We spent these two lectures discussing network data, including a whirlwhind tour of the history of network theory, representations and characteristics of networks, and algorithms for analyzing network data.

People have studied theoretical problems on and properties of graphs for a long time, but only in the last few decades have we had access to real network data, such as online social networks or the topology of the Internet. When these data became available, it quickly became clear that real networks looked quite different than well-studied theoretical models (e.g., Erdős–Rényi random graphs). For example, many real networks have highly skewed degree distributions, reflecting the fact that most people in a social network have few friends while only a few people have many friends. At the same time, social networks typically have short path lengths, in the sense that one needs only to traverse a handful of links to connect a randomly selected set of people in the network.

After discussing many different types of networks that we might analyze as well as the various levels of abstraction available for representing them, we turned to algorithms for efficiently computing shortest path lengths, connected components, mutual friends, and clustering coefficients.

We started with the problem of finding the shortest distance between a single source node and all other nodes in a (undirected, unweighted) network, as measured by the fewest number of edges you need to traverse to get from the source to every other node. (Every researcher’s favorite version of this is computing their Erdős number, the academic take on the more well-known Kevin Bacon game. Compute yours here.)

Breadth first search (BFS) provides a nice solution. The intuition behind BFS is simple: we start from the source node and mark it as distance zero from itself. Then we visit each of its neighbors and mark those as distance one. We repeat this iteratively, pushing forward a boundary of recently discovered nodes that are one additional hop from the source at each step. BFS visits each node and edge in a network once, scaling linearly in the size of the network. If, however, we would like to find the shortest distance between all pairs of nodes then we must repeat this for each possible source node, and so this quickly becomes prohibitively expensive for even moderately sized networks. (See here for fancier, more efficient algorithms.)

Next we looked at using BFS for a related problem: finding the number of connected components, or separate pieces, of a network. We did this by simply looping over our shortest path code, seeding it on each iteration with a currently unreachable node as the source until we reach all nodes. We gave the reachable nodes in each BFS a unique label corresponding to its component.
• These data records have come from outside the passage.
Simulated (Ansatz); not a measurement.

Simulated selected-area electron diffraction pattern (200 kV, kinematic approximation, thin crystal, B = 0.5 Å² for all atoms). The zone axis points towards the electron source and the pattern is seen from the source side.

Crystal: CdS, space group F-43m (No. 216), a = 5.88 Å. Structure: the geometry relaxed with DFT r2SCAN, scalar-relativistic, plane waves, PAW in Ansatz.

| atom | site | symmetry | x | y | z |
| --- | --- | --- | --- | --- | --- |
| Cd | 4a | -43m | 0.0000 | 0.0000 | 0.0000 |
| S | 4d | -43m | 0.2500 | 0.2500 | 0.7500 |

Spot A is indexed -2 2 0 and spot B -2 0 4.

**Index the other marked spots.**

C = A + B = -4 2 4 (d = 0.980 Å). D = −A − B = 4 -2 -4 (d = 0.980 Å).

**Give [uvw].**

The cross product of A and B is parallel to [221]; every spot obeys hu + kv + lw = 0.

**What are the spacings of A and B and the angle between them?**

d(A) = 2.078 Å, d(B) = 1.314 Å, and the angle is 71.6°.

Then we moved on to computing the number of friends that any two nodes have in common, motivated by the problem of friend recommendations on social networks. The underlying idea can be traced back to Granovetter: two people are likely to know each other if they have many mutual friends. To compute the number of mutual friends between all pairs of nodes, we exploit the fact that the neighbors of every node share that node as a common friend. To count all mutual friends we simply loop over each node and increment a counter for every pair of its neighbors. For each node this scales as the square of its degree, so the whole algorithm scales as the sum of the squared degrees of all nodes. This can quickly become expensive if we have even a few high-degree nodes, which are quite common in practice.

Finally, we looked at the closely related problem of counting the number of triangles around each node in a network. This algorithm is nearly identical to computing mutual friends, as we generate the same set of two-hop paths through all pairs of a node’s neighbors, but simply increment different counters to generate different results. Instead of accumulating mutual friends for each pair of a node’s neighbors, we ask whether every pair of neighbors are themselves directly connected. If so, we count this as (half of) a triangle in which the node participates. Dividing the number of closed triangles in a network by the number of possible triangles that could be present gives a useful for how clustered a network is.

To better understand properties of networks and how to compute them, we looked at a few example networks in R using the igraph package. See the notebooks on the course GitHub page for related code and data used in the lectures.